I'm trying to mutate several columns whose column names have the same prefix and a number as suffix. Each column is mutated based on a value in another column with the corresponding suffix in its name. I can run mutate
using each pair of columns explicitly. However, I'd prefer, if possible, to use a single across
operation, but can't figure out how to make it work.

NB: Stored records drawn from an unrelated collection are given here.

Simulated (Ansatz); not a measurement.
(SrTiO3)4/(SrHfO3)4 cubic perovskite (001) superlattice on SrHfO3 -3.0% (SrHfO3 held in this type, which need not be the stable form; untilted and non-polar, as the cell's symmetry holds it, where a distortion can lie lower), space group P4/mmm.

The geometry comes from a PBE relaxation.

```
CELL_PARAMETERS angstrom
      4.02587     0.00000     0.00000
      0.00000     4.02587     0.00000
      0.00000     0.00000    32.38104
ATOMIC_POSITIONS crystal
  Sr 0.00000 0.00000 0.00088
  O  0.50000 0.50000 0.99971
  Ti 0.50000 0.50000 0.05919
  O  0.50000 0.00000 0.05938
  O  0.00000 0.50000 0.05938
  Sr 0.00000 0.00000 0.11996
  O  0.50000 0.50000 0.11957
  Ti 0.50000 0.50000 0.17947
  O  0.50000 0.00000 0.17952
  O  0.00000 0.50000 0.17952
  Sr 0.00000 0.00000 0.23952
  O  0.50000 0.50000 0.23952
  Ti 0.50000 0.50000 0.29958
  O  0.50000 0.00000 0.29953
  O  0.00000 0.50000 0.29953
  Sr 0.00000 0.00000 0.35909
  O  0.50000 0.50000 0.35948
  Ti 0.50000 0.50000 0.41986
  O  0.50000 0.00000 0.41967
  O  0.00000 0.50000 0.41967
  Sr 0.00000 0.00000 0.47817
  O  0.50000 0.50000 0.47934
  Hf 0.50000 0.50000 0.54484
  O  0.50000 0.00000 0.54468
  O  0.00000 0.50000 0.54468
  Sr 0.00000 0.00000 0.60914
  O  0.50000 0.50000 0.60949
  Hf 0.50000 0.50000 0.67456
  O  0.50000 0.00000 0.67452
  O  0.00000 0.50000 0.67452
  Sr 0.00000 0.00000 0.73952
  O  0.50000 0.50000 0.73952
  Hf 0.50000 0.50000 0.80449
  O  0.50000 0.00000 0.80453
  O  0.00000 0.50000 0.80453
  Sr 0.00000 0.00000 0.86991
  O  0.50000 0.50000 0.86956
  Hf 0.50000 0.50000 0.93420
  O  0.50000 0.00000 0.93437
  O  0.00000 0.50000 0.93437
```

Below is an example: In the data below, when there's a missing value in a units
column, I want to put a "U"
in the corresponding status
column. So, in this case, units1
has a missing value in row 2, so, in status1
we want row 2 to change from "P"
to "U"
, and likewise for row 4 of the units3
, status3
pair.
library(tidyverse)
# Fake data
set.seed(2)
d = bind_cols(
paste0("status", 1:3) %>%
set_names() %>%
map_df(~sample(c("P","F"), 5, replace=TRUE)),
paste0("units", 1:3) %>%
set_names() %>%
map_df(~sample(c(0:2,NA), 5, prob=c(4,4,4,1), replace=TRUE))
)
d
#> # A tibble: 5 x 6
#> status1 status2 status3 units1 units2 units3
#> <chr> <chr> <chr> <int> <int> <int>
#> 1 P F P 1 1 2
#> 2 P P P NA 2 0
#> 3 F P F 0 1 2
#> 4 F P P 2 0 NA
#> 5 F F P 0 2 0
This can be done by mutating each column separately, which I'd like to avoid:
# Option 1: The hard way
d %>%
mutate(status1 = case_when(is.na(units1) ~ "U",
TRUE ~ status1),
status2 = case_when(is.na(units2) ~ "U",
TRUE ~ status2),
status3 = case_when(is.na(units3) ~ "U",
TRUE ~ status3))
#> # A tibble: 5 x 6
#> status1 status2 status3 units1 units2 units3
#> <chr> <chr> <chr> <int> <int> <int>
#> 1 P F P 1 1 2
#> 2 U P P NA 2 0
#> 3 F P F 0 1 2
#> 4 F P U 2 0 NA
#> 5 F F P 0 2 0
It can also be done by pivoting to long, mutating once, then pivoting back to wide. Even though it takes just one mutate, it is still verbose and has the added complexity of having to figure out a somewhat mind-boggling pivoting operation.
# Option 2: pivot_longer
d %>%
rename_all(~gsub("([1-3])", "_\\1", .)) %>%
pivot_longer(everything(),
names_to=c(".value", "seq"),
names_sep="_") %>%
mutate(status = case_when(is.na(units) ~ "U",
TRUE ~ status)) %>%
pivot_wider(names_from=seq, values_from=c(status, units),
names_sep="") %>%
unnest()
#> # A tibble: 5 x 6
#> status1 status2 status3 units1 units2 units3
#> <chr> <chr> <chr> <int> <int> <int>
#> 1 P F P 1 1 2
#> 2 U P P NA 2 0
#> 3 F P F 0 1 2
#> 4 F P U 2 0 NA
#> 5 F F P 0 2 0
Okay, now for the across
version that I'm trying to figure out:
I use across(matches("^status")
, to operate on each of the three status
columns. The mutate operation needs to successively check the corresponding units
column for each status
column. That is, when status1
is being mutated, it needs to use units1
for the is.na()
condition, and so on.
My thought was to get the numeric suffix for status
using cur_column()
and paste that onto "units" to get a string like "units1"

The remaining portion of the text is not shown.